[Help]: Loss NaN occured while training VALL-E during the second stage (the NAR decoder)

open-mmlab / Amphion

Amphion (/æmˈfaɪən/) is a toolkit for Audio, Music, and Speech Generation. Its purpose is to support reproducible research and help junior researchers and engineers get started in the field of audio, music, and speech generation research and development.

https://openhlt.github.io/amphion/

MIT License

4.28k stars 364 forks source link

[Help]: Loss NaN occured while training VALL-E during the second stage (the NAR decoder) #211

Closed Ming-er closed 2 weeks ago

Ming-er commented 1 month ago

Sorry to bother you. I've been working on training the VALL-E model from scratch using LibriTTS. I followed the scripts to prepare the training data. Due to hardware limitations (1 x RTX 4090), I used fp16 and set the batch_size to 1 to train the AR decoder for 20 epochs, with other configs remaining unchanged. The training/validation loss finally converged to about 2.79/3.06 after the last epoch, respectively. However, when I used the trained AR decoder from the last epoch to subsequently train the NAR decoder, the loss started normal, fluctuating between 15 and 5, but then turned to NaN during the last half of epoch 0. Can you help me to find out the problem? I am looking forward to your reply.

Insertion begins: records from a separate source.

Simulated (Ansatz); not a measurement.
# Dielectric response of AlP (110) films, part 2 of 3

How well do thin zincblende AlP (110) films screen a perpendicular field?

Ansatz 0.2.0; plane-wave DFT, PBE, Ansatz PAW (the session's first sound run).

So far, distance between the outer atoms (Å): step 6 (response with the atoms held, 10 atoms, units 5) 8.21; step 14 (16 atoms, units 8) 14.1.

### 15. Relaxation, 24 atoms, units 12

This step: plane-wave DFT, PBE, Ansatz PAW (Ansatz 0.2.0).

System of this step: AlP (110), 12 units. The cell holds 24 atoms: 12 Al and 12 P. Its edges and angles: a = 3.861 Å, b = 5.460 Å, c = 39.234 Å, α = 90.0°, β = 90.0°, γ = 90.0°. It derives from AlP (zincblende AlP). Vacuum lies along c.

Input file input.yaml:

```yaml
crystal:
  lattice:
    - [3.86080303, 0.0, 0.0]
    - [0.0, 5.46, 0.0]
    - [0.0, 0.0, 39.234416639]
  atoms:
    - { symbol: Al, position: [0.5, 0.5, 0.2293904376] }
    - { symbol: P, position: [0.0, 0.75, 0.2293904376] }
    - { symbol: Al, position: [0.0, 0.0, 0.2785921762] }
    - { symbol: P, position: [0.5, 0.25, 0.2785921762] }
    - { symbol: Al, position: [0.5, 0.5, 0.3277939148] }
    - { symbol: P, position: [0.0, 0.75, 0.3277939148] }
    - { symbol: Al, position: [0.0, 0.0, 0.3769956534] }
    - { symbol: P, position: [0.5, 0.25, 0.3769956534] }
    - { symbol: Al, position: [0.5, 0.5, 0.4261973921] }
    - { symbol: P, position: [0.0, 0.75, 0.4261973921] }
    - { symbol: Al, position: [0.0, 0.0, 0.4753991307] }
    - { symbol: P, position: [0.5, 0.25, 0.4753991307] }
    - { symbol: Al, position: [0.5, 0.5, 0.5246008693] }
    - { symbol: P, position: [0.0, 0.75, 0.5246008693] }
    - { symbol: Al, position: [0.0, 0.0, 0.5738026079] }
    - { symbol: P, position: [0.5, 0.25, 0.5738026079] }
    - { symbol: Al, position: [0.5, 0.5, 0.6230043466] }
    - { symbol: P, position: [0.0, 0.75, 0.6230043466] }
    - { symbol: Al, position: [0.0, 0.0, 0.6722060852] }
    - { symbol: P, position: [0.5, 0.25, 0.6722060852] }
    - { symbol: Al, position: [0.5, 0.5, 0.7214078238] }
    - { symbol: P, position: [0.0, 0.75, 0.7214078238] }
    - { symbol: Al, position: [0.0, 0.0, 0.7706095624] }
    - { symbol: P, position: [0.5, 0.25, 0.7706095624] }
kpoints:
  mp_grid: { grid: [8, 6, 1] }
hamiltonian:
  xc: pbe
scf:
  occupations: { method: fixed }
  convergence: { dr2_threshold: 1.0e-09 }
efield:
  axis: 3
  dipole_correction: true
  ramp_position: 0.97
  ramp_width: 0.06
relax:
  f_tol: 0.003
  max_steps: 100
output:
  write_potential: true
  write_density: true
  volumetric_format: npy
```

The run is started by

jiaqili3 commented 1 month ago

Hi, thanks for using our repo! Encountering NaN loss may indicate that you use too large learning rates, or your data contains some out-of-distribution samples that breaks the normal optimization. I would suggest you try to decrease the learning rate, and clipping the grad norm would also help (using torch.nn.utils.clip_grad_norm_, you could search for how to do this).

We have a new version of VALL-E training codes coming soon, which could provide better performance and faster convergence. Stay tuned and I hope you'll like that!

jiaqili3 commented 2 weeks ago

Hi @Ming-er, our new valle release is out, and in our experiments we haven't met the NaN loss issue. The clip_grad_norm has also been added to its trainer. If you have further questions you're welcome to reopen the issue. Thanks!